Hydrogen’s role in enabling countries to reach net-zero targets may be complicated by its indirect, short-term global warming potential, suggests a recent study by environmental non-profit the Environmental Defense Fund (EDF).
The study, titled ‘Climate consequences of hydrogen emissions’ and published in peer-reviewed journal Atmospheric Chemistry and Physics, notes that hydrogen’s warming impact is “overlooked and underestimated”, as the indirect warming effects of the gas may last only a couple of decades—whereas standard methods for measuring climate impacts tend to consider warming potential in the long term.
“When we started looking into [hydrogen], we realised that, even though there was a history of literature pointing out these warming effects of hydrogen, it was almost always communicated using the standard global warming potential with [a] 100-year time horizon,” Ilissa Ocko, climate scientist at EDF and co-author of the paper, tells Hydrogen Economist.
1pc – Hydrogen leak rate in best-case scenario
Hydrogen reacts with hydroxyl radicals—a naturally occurring sink for potent short-term greenhouse gas methane—in the atmosphere, which increases the amount of methane as well as other greenhouse gases such as tropospheric ozone and stratospheric water vapour. As such, while switching to hydrogen avoids emissions of long-lived greenhouse gas CO₂, hydrogen leaks can both contribute to and deplete the capacity to remove short-lived greenhouse gases.
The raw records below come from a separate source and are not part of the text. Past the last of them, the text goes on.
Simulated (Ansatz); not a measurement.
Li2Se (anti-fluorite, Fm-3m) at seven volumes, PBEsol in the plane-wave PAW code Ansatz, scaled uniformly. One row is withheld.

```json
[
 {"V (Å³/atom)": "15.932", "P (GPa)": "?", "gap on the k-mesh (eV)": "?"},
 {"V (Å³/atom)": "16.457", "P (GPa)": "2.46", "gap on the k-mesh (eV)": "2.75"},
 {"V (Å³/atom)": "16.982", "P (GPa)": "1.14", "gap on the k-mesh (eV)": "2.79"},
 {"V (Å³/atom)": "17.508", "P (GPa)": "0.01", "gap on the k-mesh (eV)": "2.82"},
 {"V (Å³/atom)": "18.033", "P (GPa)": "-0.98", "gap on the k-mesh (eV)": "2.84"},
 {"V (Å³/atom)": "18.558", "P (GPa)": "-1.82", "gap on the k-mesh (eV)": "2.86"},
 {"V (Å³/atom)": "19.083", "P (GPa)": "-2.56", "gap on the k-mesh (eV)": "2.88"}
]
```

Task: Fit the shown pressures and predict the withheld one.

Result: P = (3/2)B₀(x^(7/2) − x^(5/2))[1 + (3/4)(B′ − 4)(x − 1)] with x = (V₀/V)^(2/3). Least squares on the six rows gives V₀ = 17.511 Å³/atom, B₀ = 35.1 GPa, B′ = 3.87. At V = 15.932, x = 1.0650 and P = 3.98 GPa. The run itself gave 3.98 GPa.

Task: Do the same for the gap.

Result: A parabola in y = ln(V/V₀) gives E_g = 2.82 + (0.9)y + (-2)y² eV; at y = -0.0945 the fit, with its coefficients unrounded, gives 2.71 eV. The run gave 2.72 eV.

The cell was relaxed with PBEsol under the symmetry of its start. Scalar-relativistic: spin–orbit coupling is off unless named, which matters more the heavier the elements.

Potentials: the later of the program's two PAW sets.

Assessing what impact scaling up the hydrogen economy would have on the climate in the short term is further complicated by a lack of data on small-scale leaks throughout the value chain.
“We realised it was a very similar issue to what we found ten years ago with natural gas, that there was no data on how much was actually leaking in total,” Ocko says, noting that the scale of small but important hydrogen leaks can be in the parts per billion—too small for most available sensors to measure.
EDF is working with industrial sensor and software developer Aerodyne Research to advance its ability to measure hydrogen leaks to assess the scale of leakage in the existing supply chain.
“We want to start adding it up: how much is leaking from the electrolyser? How much is leaking when you compress it? How much is leaking when you store it? How much is leaking when you move it? When you add it all up, that is when it can become significant,” she says, adding that literature to-date estimates leakage may range from 1-10pc per unit of hydrogen consumed.
While 10pc is on the higher end of estimates and would represent a major loss of valuable product for the industry, the true scale of potential leakage throughout the global supply chain remains unknown.
In the study’s best-case scenario, with a hydrogen and methane leak rate of 1pc, green and blue hydrogen would respectively realise a greater than 95pc and 85pc decrease in warming effect 100 years after switching from fossil fuels, and green would realise this decrease within ten years.
“If you were to minimise your methane leaks… then blue hydrogen should be better for the climate than fossil fuels” Ocko, EDF
But in the worst-case scenario, with a hydrogen leak rate of 10pc and methane leak rate of 3pc, while both forms of hydrogen would still decrease warming 100 years after the switch, blue hydrogen could have a worse climate impact than fossil fuels ten and 20 years on from switching.
“It is that extra methane that really pushes blue hydrogen over the top in terms of being worse [in the short term] than the fossil fuel applications you are replacing,” says Ocko. “If you were to minimise your methane leaks, which we are much further along in terms of having available actions and measures to do that and to monitor that, then blue hydrogen should be better for the climate than fossil fuels. How much better will depend on your hydrogen leakage.”
While reducing long-term warming impacts via avoided CO₂ emissions is important for preventing catastrophic climate change, the consequences of emitting greenhouse gases with short-term global warming potential—including the higher probability that extreme weather events are more frequent and more severe—should not be overlooked, Ocko warns.
“That is why we focus so much on methane, because it is a quarter of today’s warming, but that warming is all from recent emissions in the past 10-20 years. The moment we stop replenishing the atmosphere with methane, we can almost immediately reduce that warming impact,” she adds.
One way to reduce leaks could be to limit the volume of hydrogen stored and transported as a gas. The industry is exploring shipping hydrogen as ammonia, followed by either reconversion or direct consumption. A recent report by consultancy Wood Mackenzie estimates ammonia to be the second-most cost-effective way to ship hydrogen, just behind the liquid form, with existing infrastructure a key advantage.
“First principle is, if you are converting hydrogen into ammonia, and then shipping it as ammonia, you are going to cut out a big part of that value-chain pathway where the hydrogen could be leaking. But ammonia leakage has its own concerns, so it is not perfect, even though it would minimise the hydrogen leakage risk,” says Ocko.
Further research will be needed to quantify how much hydrogen leakage occurs during transportation, conversion to other products and reconversion, she adds.